Former Huddersfield Technical College

Application from 2018 finally determined:

Thankfully the main portico building will not be lost to this development (which looks to be predominantly surface carparking). However the latter elements of the stone building are to be lost, including the linking tower from 1876. The entire building benefits from a Grade II* listing, however this has tacitly only applied to what was the 1831 Infirmary building.

The original Infirmary building, shown with the 1876 extension to the right, including the linking tower which will be demolished

The bulk of the campus to be lost dates from 1932, and hints towards an art deco character. The building fronting Halifax Road is from earlier (circa 1901), and boasts an excellent mansard roof, the loss of which will be regrettable for Huddersfield.

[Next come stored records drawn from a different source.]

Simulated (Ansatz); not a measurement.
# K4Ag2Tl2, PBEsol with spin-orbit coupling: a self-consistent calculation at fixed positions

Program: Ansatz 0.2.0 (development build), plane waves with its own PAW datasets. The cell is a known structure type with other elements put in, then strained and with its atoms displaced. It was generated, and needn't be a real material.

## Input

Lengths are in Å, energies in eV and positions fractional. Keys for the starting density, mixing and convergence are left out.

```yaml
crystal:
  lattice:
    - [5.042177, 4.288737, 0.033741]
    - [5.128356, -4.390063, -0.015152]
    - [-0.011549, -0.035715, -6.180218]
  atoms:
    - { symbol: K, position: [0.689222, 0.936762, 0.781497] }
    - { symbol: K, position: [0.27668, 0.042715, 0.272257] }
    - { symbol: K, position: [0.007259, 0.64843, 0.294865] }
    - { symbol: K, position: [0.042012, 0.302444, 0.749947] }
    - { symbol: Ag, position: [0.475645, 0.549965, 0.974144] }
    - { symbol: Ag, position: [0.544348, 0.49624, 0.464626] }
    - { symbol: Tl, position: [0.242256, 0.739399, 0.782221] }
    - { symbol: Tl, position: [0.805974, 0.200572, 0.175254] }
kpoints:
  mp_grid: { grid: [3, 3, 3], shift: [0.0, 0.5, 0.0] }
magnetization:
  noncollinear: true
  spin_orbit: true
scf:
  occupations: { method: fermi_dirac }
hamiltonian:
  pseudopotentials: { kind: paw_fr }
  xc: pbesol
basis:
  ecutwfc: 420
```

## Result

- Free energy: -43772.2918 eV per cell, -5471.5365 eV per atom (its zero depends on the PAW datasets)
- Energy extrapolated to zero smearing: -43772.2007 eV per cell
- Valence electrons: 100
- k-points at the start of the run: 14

It is a shame that the towers and the 1901 block couldn’t be negotiated for, as they are stunning buildings that establish a strong urban grain in this part of the Town Centre.

The new supermarket will be a stark contrast with the ornate civic character of the college. The apartments to the north laudably address the street frontage. However, the contrasting architecture of the buildings my result in the Old Infirmary appearing as an awkward relic.

It is also frustrating that this approval has suddenly appeared 4 years after the original application. It will be quite a shock to the people of Huddersfield to see this quarter being suddenly torn up.

The art deco (ish) elevation facing Portland Street, which will be lost


One response to “Former Huddersfield Technical College”

  1. Geoff Hughes says :

    There’s a lot more to this than the developer’s press release. Only the hideous Lidl building has permission to proceed, and that was approved by Kirklees labour councillors on the planning committee AGAINST officer recommendation. This and its car park will replace equally hideous, derelict and vandalised 1960s college buildings.

    Plot 1 and Plot 2 (incl the 1930s buildings) are merely to be sold on to another developer who will have to put in a detailed full planning app from scratch. The 1831 infirmary buildings are therefore likely to remain in limbo for some mre years as there has been no developer interest in taking on these two plots for years. And Kirklees Council still refuses to issue enforcement for maintenance of the listed buildings and statue, having now let the current developer make his profit and exit without having delivered his previous commitments to maintain!